Location. Location. Location.
That’s my take-away from sampling vineyard-specific Russian River Valley wines courtesy of Gary Farrell Vineyards and Winery in California.
The four pinot noirs — ranging $55-$75 — were McDonald Mountain Vineyard, Bacigalupi Vineyard, Hallberg Vineyard and Martaella Vineyard. The three chardonnays — averaging about $60 — were Olivet Lane Vineyard, Rochioli Vineyard and Ritchie Vineyard.
These are wines generously past my wallet, perhaps past the pocketbooks of most of the wine writers on a nationwide Zoom presentation from Gary Farrell winemaker Theresa Heredia. The vineyard-designated wines we sampled are only available at the winery and to its wine club members. However, Gary Farrell Russian River Selection (blends) pinot noir and chardonnay are available in Triad wine stores and a few grocery stores.
The Russian River Valley is an appellation within the larger appellation of Sonoma. But even in this generally cooler growing region — thanks to proximity to the Pacific Ocean and San Pablo Bay and the fogs those bring — there are further micro-climates, distinct soil patterns and geographic quirks.
The Russian River Valley is one of the world’s best areas for pinot noir and chardonnay. Indeed, grapes from Bacigalupi Vineyard made Chateau Montelena’s winning wine at the 1972 Judgment in Paris competition against renowned French vineyards.
I invited neighbors to this Farrell vineyard-specific tasting to hear from the winemaker, sample the wines and see if guest could pinpoint stylistic differences.
Think about it: Same Russian River Valley location. Same 2017 vintage. Same varietals. Same winemaker. Same harvest conditions.
The difference? They were grown on different parcels influenced by their place of birth. Even within these vineyards, there are unique variations in micro-climate and terrain.
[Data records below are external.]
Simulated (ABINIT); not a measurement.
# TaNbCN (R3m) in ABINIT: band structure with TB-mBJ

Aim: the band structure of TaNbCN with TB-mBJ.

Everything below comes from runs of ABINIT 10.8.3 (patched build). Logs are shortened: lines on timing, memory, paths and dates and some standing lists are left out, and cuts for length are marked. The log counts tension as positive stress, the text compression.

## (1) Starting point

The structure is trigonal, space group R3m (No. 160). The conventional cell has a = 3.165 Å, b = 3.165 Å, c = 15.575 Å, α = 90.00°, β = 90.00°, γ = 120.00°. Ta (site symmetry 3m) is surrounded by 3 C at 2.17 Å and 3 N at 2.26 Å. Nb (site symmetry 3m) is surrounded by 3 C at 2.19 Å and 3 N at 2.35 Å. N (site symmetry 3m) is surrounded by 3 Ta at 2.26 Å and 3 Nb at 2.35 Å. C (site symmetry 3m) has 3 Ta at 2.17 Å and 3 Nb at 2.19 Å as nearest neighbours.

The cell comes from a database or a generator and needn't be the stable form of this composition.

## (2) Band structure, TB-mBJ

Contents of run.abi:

Gary Farrell Vineyards and Winery — founded in 1982 — chooses its grapes from 36 independent vineyards so its large portfolio of wines can vary. The Farrell brand is iconic in California. I liken its chardonnays and pinots to a Burgundian style.
So, could everyday enthusiasts detect differences and describe aromas and flavors? You bet. Sure, we haggled over when plum, cherry, black raspberry, caramel, clove, vanilla, violet, cola, lavender, cranberry, pomegranate, black tea, mushroom, licorice, strawberry, blueberry and smoke were more prominent in individual pinot noirs.
One chardonnay was creamier, another minerals in a glass, another showing elevated acids. Stone fruit in some, tropical fruit in another, citrus notes all around.
Did we agree on the profile of each? No. Everyone’s perceptions are different.
But the aha moment is how different vineyards within the same area allows the winemaker to bring out unique, site-specific, characteristics.
Doubt it? You could try this at home on a global scale (and on a budget), comparing syrah from France, Australia, Washington, South America, even North Carolina.
Or drill down farther, comparing pinot noir from Napa, Sonoma, Mendocino, Santa Barbara, the Central Coast in California — and for grins, throw in one from France.
Comparative tastings of the same varietal against different geographies large or small strengthens the palate, expands the vocabulary — and if you invite friends — elevates volume in the room.